Every day I watch my three-year-old son learn to navigate the politics of the playground in languages not his own.
We currently live in Bangkok, Thailand, where my husband works as a United States Foreign Service Officer. The city is vibrant and varied. Motorbikes zip in and out of traffic and neon-bright tuk-tuks ferry tourists to golden temples or bustling markets ripe with the smells of lime, coriander, and grilled pork. On any given day, I see Buddhist monks in saffron robes, Thai middle school students in lilac blue uniforms, Japanese businessmen clutching leather briefcases, and American babies carried by their Cambodian nannies.
While my husband conducts visa interviews or helps distressed American citizens, I’ve primarily learned the lay (and law) of the land through the city’s parks and playgrounds. Our apartment complex’s communal playground offers a lesson in cultural geography. Like Bangkok, the playground is multicultural and multilingual. Thai, Japanese, English, Russian, and Burmese (spoken in Myanmar) are the predominant languages I hear as children run around, bounce up and down on the see-saws, try to climb up the scuffed yellow slides, and scoot past each other on their balance bikes.
I usually observe this chaos while sitting on a tiled bench near the sandbox while my three-year-old son pours sand into a dump truck. As he plays—whether by himself or with others—I sometimes try to play the role of a bored observer, hoping to facilitate his sense of adventure and independence.
To paraphrase Hamlet, “the play’s the thing.” In this case, play is how children grow, how they make mistakes, how they draw limits, and how they explore their inner and social worlds. Play brings provocations, invitations, negotiations.
I like that idea. But I would like the idea more if I could guarantee that other children on the playground understood my son. Not knowing the language of the playground can be disorientating.
I watch as my son approaches a Japanese boy, clearly (in his mind) asking him for a turn with a toy car. The boy—who probably does not speak English, and would not understand toddlerese even if he does—ignores my son. What my son is trying to do is what I have asked him to do countless times—“ask to have a turn before taking a toy”—and I know that he is trying to make himself understood. I cannot rush to help; I do not know Japanese, and I cannot ask this boy to share. Instead, I feel pain for my son—trying so hard to be polite, yet ignored and misunderstood. I break my facade of a bored observer and interrupt his play. “Thanks for asking politely, buddy!” I call out.
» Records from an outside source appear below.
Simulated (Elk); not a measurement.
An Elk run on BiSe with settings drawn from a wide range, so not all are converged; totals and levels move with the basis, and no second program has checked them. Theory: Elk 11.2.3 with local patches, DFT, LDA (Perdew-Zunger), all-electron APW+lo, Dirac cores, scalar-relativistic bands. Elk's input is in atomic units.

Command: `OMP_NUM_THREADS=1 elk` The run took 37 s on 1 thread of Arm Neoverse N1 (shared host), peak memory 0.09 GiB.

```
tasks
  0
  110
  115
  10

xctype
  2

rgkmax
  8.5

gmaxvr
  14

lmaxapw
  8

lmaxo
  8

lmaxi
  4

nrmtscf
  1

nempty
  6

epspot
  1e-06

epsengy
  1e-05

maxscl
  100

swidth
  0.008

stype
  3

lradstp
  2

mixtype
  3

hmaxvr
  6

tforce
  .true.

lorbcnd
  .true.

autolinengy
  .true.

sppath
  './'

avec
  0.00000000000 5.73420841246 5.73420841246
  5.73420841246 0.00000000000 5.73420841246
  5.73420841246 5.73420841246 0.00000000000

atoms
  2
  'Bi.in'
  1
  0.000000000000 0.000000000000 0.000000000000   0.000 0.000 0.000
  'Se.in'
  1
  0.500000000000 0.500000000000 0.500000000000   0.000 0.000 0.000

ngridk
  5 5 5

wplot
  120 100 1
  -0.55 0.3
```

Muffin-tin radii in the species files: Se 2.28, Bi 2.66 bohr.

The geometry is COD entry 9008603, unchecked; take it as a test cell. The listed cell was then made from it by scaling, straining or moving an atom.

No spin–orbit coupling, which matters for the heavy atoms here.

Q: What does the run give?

Later, as we take the elevator back to our apartment, I tell my son that not every child on the playground will understand him. “That little boy is from Japan and speaks Japanese,” I say.
“It’s okay, Mom,” my son says, unfazed. “Next time, I sing ‘Totoro’ to him.”
At its very mention, the cheery theme song from My Neighbor Totoro fills my mind, and I laugh. I give my son’s hand an extra squeeze, contemplating the miracle of his working mind. He expects to be understood. To him, there is no doubt that singing a song from a Japanese cartoon will help others know he wants their friendship, even if he cannot pronounce Konnichiwa.
From child psychologists and self-described “experts” trying to sell the latest language-learning app, to moms I meet at the park, I’m constantly told that the best time for a child to learn “another” language is when they are young. There is truth to this. I’ve read the research, looked at data—neural pathways are malleable and impressionable during these crucial early years of life. And younger children learn differently than older children or adults; they generally communicate through imitation, through playful interactions, and are less embarrassed about making mistakes.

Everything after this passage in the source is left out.